Opening: June 23, 2017, 7 pm
The exhibition is on view through 16 September, 2017
Art Archives is an exhibition offering insight into the preoccupations and passions of artists for whom collecting has become part of their artistic practice. The collections of one of the most significant contemporary painters and a leading conceptualist are a presentation of two artistic narratives where the metaphor of the archive opens up a space for discussing the ways we read art and write history. Tomasz Ciecierski’s Picture Archive and Jarosław Kozłowski’s Time Archive are two collections that have been transformed by their authors into two spectacular installations. The exhibition is a double voice of artists whose art, stemming from different traditions and addressing different references, enters in a dialogue on the basis of thinking about the ways of writing (art) history.
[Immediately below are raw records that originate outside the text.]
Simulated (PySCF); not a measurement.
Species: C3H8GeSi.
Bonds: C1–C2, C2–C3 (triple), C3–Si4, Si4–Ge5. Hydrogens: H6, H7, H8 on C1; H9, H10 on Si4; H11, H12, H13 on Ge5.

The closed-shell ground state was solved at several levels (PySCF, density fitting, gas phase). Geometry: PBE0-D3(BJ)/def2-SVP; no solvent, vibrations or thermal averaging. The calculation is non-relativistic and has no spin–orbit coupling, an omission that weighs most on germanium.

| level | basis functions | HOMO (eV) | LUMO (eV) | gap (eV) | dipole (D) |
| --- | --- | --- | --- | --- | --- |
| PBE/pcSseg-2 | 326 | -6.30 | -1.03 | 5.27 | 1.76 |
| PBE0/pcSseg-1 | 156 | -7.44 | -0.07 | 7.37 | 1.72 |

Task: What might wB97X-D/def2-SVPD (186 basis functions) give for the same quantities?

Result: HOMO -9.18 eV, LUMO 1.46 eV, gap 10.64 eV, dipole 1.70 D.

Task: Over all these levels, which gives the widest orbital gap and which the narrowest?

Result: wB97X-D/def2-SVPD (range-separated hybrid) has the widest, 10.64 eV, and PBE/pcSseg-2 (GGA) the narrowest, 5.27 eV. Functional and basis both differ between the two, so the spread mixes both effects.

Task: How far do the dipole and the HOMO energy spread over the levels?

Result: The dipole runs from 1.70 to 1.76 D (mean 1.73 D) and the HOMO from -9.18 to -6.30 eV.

Jarosław Kozłowski’s Times Archive, consisting of a monumental collection of alarm clocks, amassed over a time span of over 25 years, is the artist’s most spectacular installation to date dealing with time, a category he has explored in his art since the end-1960s. A huge installation with rows of metal racks and hundreds of alarm clocks showing different times and marked with the initials of their former owners, it is an archive of personal times, non-monopolized memories, and alternative histories. The aesthetics of accumulation of a vast collection of all kinds of alarm clocks running according to their own time finds an extension in the swooshing noise of their simultaneous ticking. Contrary to the proverbial silence of the archives, the Times Archive space is activated by sounds, resounding with the memory triggered off by hundreds of ticking clocks. In Kozłowski’s earlier installations, it was impossible to get anchored in time; his manipulations of clocks, each of which showed a different time, deprived the spectator of temporal points of reference. The artist makes it impossible for us to trust any measures, norms , or standards; even the simple question of “what time is it?” becomes a trap here.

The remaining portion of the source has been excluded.